Spider-Man: Homecoming is the first Spidey film worthy of the name — and it might also indicate a step up for Marvel movies in general. That’s a bold assertion, and not one devoid of significant caveats, but bear with me. What distinguishes Homecoming from its predecessors in the Marvel Cinematic Universe is not strictly what it is — a fun and passably diverting popcorn flick — but what it suggests about the future of comic book films in general. These things clearly aren’t going away, but the critical and commercial success of a third Spider-Man reboot implies that there may still be hope for some of the company’s other beloved properties that have languished under the mismanagement of other studios for decades (looking at you, Fantastic Four).

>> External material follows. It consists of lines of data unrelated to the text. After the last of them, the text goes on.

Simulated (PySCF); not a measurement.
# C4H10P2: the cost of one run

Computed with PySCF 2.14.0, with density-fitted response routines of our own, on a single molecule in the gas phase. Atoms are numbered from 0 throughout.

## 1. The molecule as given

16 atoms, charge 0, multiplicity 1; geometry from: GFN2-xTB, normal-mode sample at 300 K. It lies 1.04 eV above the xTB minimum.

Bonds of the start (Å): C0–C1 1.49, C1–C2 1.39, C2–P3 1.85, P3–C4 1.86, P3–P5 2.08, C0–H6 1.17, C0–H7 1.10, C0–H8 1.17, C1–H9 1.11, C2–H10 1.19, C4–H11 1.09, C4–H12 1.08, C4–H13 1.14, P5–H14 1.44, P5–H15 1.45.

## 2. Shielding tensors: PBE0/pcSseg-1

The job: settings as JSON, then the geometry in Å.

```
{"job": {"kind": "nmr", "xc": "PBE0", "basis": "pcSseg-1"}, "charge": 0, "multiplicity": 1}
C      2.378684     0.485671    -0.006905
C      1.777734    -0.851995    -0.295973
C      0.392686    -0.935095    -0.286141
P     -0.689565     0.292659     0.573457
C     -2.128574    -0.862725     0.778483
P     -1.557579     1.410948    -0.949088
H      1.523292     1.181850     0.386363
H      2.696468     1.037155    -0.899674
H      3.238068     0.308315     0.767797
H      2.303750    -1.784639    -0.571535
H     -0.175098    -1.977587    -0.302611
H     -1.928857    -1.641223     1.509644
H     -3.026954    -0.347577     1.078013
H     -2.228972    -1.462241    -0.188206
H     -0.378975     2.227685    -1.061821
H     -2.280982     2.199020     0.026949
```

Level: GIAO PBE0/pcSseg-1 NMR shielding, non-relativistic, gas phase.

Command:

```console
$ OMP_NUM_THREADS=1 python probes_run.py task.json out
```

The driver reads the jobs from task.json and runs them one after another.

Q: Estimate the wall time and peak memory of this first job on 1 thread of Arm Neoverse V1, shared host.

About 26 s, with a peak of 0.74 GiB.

Precisely what sort of dark arts Marvel Studios (by way of Disney) have practiced in order to ensure their superheroic supremacy is unclear — but what cannot be denied is that they have turned comic book lead into box office gold on more than one occasion. Now that their backroom corporate alchemy has granted them the rights to use one of the company’s properties that people actually gave a damn about prior to the advent of the MCU, they’ve proven conclusively that their mastery of the genre extends beyond the capacity to spit-shine former C-listers like the Guardians of the Galaxy.
What this iteration of your friendly neighborhood webhead gets right is what most other superhero movies get wrong. It ditches the grit, builds its story beats from a character-based perspective and remembers that a compelling villain is every bit as important as a scene-stealing hero. The script is not remotely without its problems, likely due to extensive overpolishing on the part of its six credited writers, and director Jon Watts occasionally seems to be in over his head, but the total package works better than any prior attempt to bring the character to the screen.
Tonally, Homecoming more closely resembles the Silver Age Spider-Man comics of the John Romita era than the earlier Steve Ditko period, and that’s an important distinction. By leaving the teen angst largely at the door, the creative team has opened the way for Spider-Man to be a more lighthearted alternative to the dour tendencies of modern comic book adaptations. Like the subversive vulgarity of Deadpool and the closeted arthouse sensibilities of Logan, Homecoming’s willingness to embrace the inherent absurdity of a spider-themed, super-powered teen feels like a refreshing change of pace.
With a running time exceeding two hours (not counting two stingers in the credits), Homecoming could easily have dragged — and it does falter when it devotes too much attention to tying its protagonist into the pre-existing MCU. But exceptional performances from Tom Holland and Michael Keaton, with spot-on support from Marissa Tomei and Robert Downey Jr., go a long way toward ameliorating the screenplay’s occasional hiccups. So the short version is that the well-oiled Marvel machine has turned out another winner — no great shock there. The real surprise would be if I were to finally get the decent X-Men movie I’ve been waiting for all these years. Rated PG-13 for sci-fi action violence, some language and brief suggestive comments. Now Playing at AMC Classic River Hills 10, Carolina Cinemark, Grail Moviehouse, Regal Biltmore Grande, Epic of Hendersonville, Co-Ed of Brevard.